|Picture by Martin Hayhurst © Pictures of England.com|
It was nice to be back amongst some really rather nice vintage bits and bobs, items like classic rotary-dial telephones in varying age and condition, silverware (snuffboxes, cigarette/card cases, lighters etc.) 1930s cigarette cards, but mainly jewellery and china. The event proved popular with a full car park and a large crowd attending; I spotted one or two vintage guys and gals amongst the throng.
What took me aback, though, and highlighted just how out of touch I have become with antiques fairs were the prices. The last fair I went was before vintage and retro became fashionable again so prices were on the low side but on Sunday, with a few exceptions, most items started at double figures! Granted there were quite a few examples of really sought-after names, like Clarice Cliff and Lalique - in fact there was a fair share of high-end stuff on display - but bargains were practically non-existent. I was not altogether surprised, however, as my natural interest in vintage (and programmes like Antiques Road Trip or Put Your Money Where Your Mouth Is) has meant that I've been aware of the rising price of antiques but to actually see it in the raw was still a bit of a shock. I've been to a few antiques shops and arcades more recently where the prices have been less eye-popping, so perhaps there's a chance this was an aberration.
As a result I very nearly came away with nothing (which wouldn't have been the end of the world, I only went there for a look 'round and the off-chance of picking something up). We'd wandered about, myself and my parents with whom I'd met up for the day and who pained me by commenting on practically every other item "we/ your grandparents used to have that, but gave it to the charity shop when we moved" and were getting ready to leave when I had one final rummage through a box of old pennies by the door. Most were in such bad state that they were little more than scrap but I managed to find two rather unusual ones in good condition.

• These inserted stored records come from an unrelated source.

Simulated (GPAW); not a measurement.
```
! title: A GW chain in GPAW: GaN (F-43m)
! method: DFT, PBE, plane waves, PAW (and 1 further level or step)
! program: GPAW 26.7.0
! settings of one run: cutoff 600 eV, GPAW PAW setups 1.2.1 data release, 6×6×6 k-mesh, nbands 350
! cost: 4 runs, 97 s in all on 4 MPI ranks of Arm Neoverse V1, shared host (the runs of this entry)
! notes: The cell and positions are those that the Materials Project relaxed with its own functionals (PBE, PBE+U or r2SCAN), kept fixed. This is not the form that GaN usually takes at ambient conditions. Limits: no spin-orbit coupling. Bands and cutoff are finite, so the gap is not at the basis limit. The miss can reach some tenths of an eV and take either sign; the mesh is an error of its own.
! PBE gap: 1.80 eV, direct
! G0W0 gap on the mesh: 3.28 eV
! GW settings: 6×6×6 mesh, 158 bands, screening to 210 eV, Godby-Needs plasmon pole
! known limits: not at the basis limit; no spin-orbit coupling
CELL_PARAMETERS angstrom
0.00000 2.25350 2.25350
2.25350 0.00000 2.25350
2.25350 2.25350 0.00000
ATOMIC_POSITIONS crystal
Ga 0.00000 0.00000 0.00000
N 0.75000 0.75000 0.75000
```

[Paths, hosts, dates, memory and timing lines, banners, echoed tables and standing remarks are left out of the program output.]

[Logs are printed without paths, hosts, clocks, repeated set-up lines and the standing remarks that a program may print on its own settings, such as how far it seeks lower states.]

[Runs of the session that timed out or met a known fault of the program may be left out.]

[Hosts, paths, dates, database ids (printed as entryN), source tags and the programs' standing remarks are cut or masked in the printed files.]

Dated 1935 and 1936 they consist of a Republic of Ireland 1d. coin and an old penny from the then Union of South Africa, which was still a British dominion at the time. I've not got many pre-decimal coins from outside the British Isles, so they will be a welcome addition to my collection and for a paltry 20p I couldn't say no. (Brief investigations on eBay show similar examples starting around the £1 mark, so not bad). Around 5½ million 1935 Irish pennies were minted so they're by no means ultra-rare; the South African penny I'm less sure about.
|Essex Vintage Fair|
So that's literally my two penn'orth from my latest antiques fair experience(!). There's another due to be held on the 1st April which I shall probably head along to as well. It looks from the flyer as though it may be even bigger and better than Sunday's one; I shall look forward to finding out.